Formula to calculate the resistance offered by vacuum cleaner is,

$R_{\text{vaccum}}=\frac{{\left(\Delta V\right)}^2}{P}$

Use ${\left(\Delta V\right)}^2/P$ the above equation for $R_{\text{vaccum}}$ in the above equation to rewrite $P$.

$P_{\text{delivered}}=I^2\frac{{\left(\Delta V\right)}^2}{P}$

Substitute $4.18\text{A}$ for $I$, $120\text{V}$ for $\Delta V$ and $535\text{W}$ for $P$ in the above equation to find $P$.

$\begin{array}{c}P={\left(4.18\text{A}\right)}^2\left(\frac{{\left(120\text{V}\right)}^2}{535\text{W}}\right)\\ =470.28\text{W}\\ \approx 470\text{W}\end{array}$

Therefore, the actual power delivered to vacuum cleaner is $470\text{W}$

To determine

The diameter of each of identical copper wire in the extension cord when minimum power is $525\text{W}$.

Answer to Problem 68AP

The diameter of each of identical copper wire in the extension cord is $1.59\times {10}^{-3}\text{m}$

Explanation of Solution

Given Info: A vacuum cleaner utilizes $535\text{W}$ power when connected to $120\text{V}$ supply Vacuum cleaner utilizes at least $525\text{W}$ power. The extension cord from vacuum cleaner which used to clean the car consists of two conducting wires. The total length of extension cord is $15.0\text{m}$.

Explanation:

Formula to calculate the actual minimum power delivered to vacuum cleaner is,

$P_{\min }=I^2{R}_{\text{vaccum}}$

• $P_{\text{min}}$ is the minimum acceptable power delivered to vacuum cleaner,

Use $\left(\Delta V/R_{\text{total}}\right)$ for I and $\left({\left(\Delta V\right)}^2/P\right)$ for $R_{\text{vaccum}}$ to rewrite $P_{\text{delivered}}$.
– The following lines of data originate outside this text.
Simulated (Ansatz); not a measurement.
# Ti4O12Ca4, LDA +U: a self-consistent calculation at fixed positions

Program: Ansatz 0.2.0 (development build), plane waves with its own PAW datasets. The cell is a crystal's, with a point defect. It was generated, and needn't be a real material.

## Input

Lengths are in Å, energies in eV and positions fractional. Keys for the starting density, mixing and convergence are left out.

$P_{\min }={\left(\frac{\Delta V}{R_{\text{total}}}\right)}^2\left(\frac{{\left(\Delta V\right)}^2}{P}\right)$

Rewrite the above equation in terms of $R_{\text{total}}$

$R_{\text{total}}=\frac{{\left(\Delta \text{V}\right)}^2}{\sqrt{P_{\text{min}}P}}$ (VI)

Equate (IV) and equation (VI)

$\frac{{\left(\Delta V\right)}^2}{P}+2R_{\text{c}}=\frac{{\left(\Delta \text{V}\right)}^2}{\sqrt{P_{\text{min}}P}}$

Use $R_{\text{c,max}}$ for $R_{\text{c}}$ in the above relation to rewrite it.

• $R_{\text{c,max}}$ is the maximum value of resistance of wire when power delivered to vacuum cleaner is minimum.

$\begin{array}{c}{R}_{\text{c,max}}=\frac{1}{2}\left[\frac{{\left(\Delta \text{V}\right)}^2}{\sqrt{P_{\text{min}}P}}-\frac{{\left(\Delta V\right)}^2}{P}\right]\\ R_{\text{c,max}}=\frac{{\left(\Delta V\right)}^2}{2}\left[\frac{1}{\sqrt{P_{\text{min}}P}}-\frac{1}{P}\right]\end{array}$

Substitute $120\text{V}$ for $\Delta V$, $525\text{W}$ for $P_{\text{min}}$ and $535\text{W}$ for $P$ in the above equation to find $R_{\text{c,max}}$.

$\begin{array}{c}{R}_{\text{c,max}}=\frac{{\left(120\text{V}\right)}^2}{2}\left[\frac{1}{\sqrt{\left(525\text{W}\right)\left(535\text{W}\right)}}-\frac{1}{\left(535\text{W}\right)}\right]\\ =0.1276\Omega \\ \approx 0.128\Omega \end{array}$

The maximum resistance of copper wire is $0.128\Omega$.

Conclusion:

Formula to calculate the diameter of copper wire is,

$d=\sqrt{\frac{4\rho L}{\pi R_{\text{c,max}}}}$

• $d$ is the diameter of copper wire,
• $L$ is the length of each copper wire,
• $\rho$ is the resistivity of copper,

Substitute $1.7\times {10}^{-8}\text{Ω}\text{.m}$ for $\rho$, $15.0\text{m}$ for $L$, $3.14$ for $\pi$ and $0.128\Omega$ for $R_{\text{c,max}}$ in the above equation to find $d$.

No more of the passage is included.